Albania’s Supreme Court has ruled in favor of the migrant deal between Italian prime minister Giorgia Meloni and her Albanian counterpart Edi Rama, giving the green light for a parliamentary vote in Tirana that is expected to pass without further problems.
The initial agreement between the two governments brokered in November envisioned the construction of two migrant reception facilities on Albanian soil. The facilities will be fully run by Italian personnel and allow authorities to process migrants’ asylum claims outside of Italy and the EU.
Under the agreement, the two facilities would hold 3,000 migrants at any given time, but only until their claims have been processed. A positive result would grant them entry to Italy while those with denied asylum claims are sent back to their home countries immediately.
Since the facility is outside of EU territory, allowing the Italian authorities to expedite border procedures more efficiently, Meloni expects to send up to 36,000 migrants to Albania every year.
Thirty Albanian opposition MPs attempted to block the ratification of the deal in December by referring it to the Supreme Court and challenging its constitutionality. On Monday, however, the head of the legal body publicly stated the deal was “in line with the Constitution [and] does not damage Albania’s territorial integrity.”
The ruling is seen as a defeat for the opposition not only in Tirana but also in Rome.
“Thus vanishes the last dream of the opposition that kept us nailed to our chairs in the Constitutional Affairs Committee, night and day, hoping that the agreement would not take shape,” conservative MP Riccardo De Corato said, describing the Italian Left’s fight against the agreement. “On the contrary, the Albanian court agrees with us, confirming that the Meloni government is on the right track.”
“The Cassandras of the Left, always ready to formulate portents of doom, will have to take a step back this time as well,” Sara Kelany, another MP from Meloni’s governing FdI added.
The agreement is expected to pass in the Albanian parliament without further problems, as Rama’s governing party holds 73 out of the 140 seats, but no date for the vote or the debate has been set yet.
Migrant-aiding NGOs have been also protesting the plan since day one, saying that the expected procedures and conditions inside the camp could easily violate EU law. For instance, migrants cannot usually be detained (kept inside a refugee center) while their claims are being processed in the EU, but in Albania, they can—as the plan’s legality was confirmed by Commission President von der Leyen, who even personally endorsed the proposal.
Italy has been facing a steadily increasing migratory push from across the Mediterranean, with over a million illegal arrivals registered in the past ten years, and over 155,000 in 2023. The figures are only projected to grow in the next couple of years, creating a challenge for Meloni’s Fratelli d’Italia which was elected on a strong anti-migration platform.
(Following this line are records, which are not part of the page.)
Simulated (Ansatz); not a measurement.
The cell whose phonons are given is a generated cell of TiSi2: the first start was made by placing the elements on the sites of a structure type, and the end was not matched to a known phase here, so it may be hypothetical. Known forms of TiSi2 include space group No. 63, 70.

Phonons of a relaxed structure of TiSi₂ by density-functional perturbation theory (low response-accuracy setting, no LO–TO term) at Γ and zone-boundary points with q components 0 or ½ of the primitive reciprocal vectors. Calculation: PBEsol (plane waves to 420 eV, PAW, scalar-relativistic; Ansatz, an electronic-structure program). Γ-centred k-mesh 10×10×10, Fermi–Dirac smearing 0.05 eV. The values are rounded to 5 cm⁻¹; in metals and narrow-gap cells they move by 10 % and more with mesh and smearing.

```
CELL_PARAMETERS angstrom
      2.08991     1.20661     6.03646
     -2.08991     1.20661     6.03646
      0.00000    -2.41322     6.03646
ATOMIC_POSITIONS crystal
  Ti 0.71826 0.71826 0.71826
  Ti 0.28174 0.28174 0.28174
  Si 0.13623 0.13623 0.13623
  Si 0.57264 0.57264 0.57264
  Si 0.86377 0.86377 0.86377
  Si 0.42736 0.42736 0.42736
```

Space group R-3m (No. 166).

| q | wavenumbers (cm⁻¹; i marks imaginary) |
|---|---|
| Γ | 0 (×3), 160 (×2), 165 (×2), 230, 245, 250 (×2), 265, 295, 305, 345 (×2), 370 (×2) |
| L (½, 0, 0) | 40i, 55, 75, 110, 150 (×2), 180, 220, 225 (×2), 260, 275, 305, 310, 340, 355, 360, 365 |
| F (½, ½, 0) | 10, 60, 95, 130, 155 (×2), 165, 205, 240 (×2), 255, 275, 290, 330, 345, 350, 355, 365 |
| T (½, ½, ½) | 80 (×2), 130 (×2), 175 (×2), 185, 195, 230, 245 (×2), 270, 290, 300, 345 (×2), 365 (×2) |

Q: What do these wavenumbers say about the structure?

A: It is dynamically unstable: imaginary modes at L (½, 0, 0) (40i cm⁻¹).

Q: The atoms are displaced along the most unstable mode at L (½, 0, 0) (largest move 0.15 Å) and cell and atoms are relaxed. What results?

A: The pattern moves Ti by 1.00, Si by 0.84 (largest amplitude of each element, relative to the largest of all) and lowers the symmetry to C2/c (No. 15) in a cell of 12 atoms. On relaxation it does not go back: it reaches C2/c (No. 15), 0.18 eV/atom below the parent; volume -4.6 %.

Since processing asylum claims can take weeks or even months, many of the migrants simply disappear into the country after being registered at one of the Italian reception centers—a phenomenon that the Albania deal aims to solve, at least partially.
While it is a major step toward easing Italy’s migration crisis, the 36,000 Meloni expects to send to Albania annually constitutes less than a quarter of the sea arrivals last year, which means the country needs to look for other solutions as well—like the ambitious “Mattei-plan” that seeks to boost up to dozens of African economies to curb migration.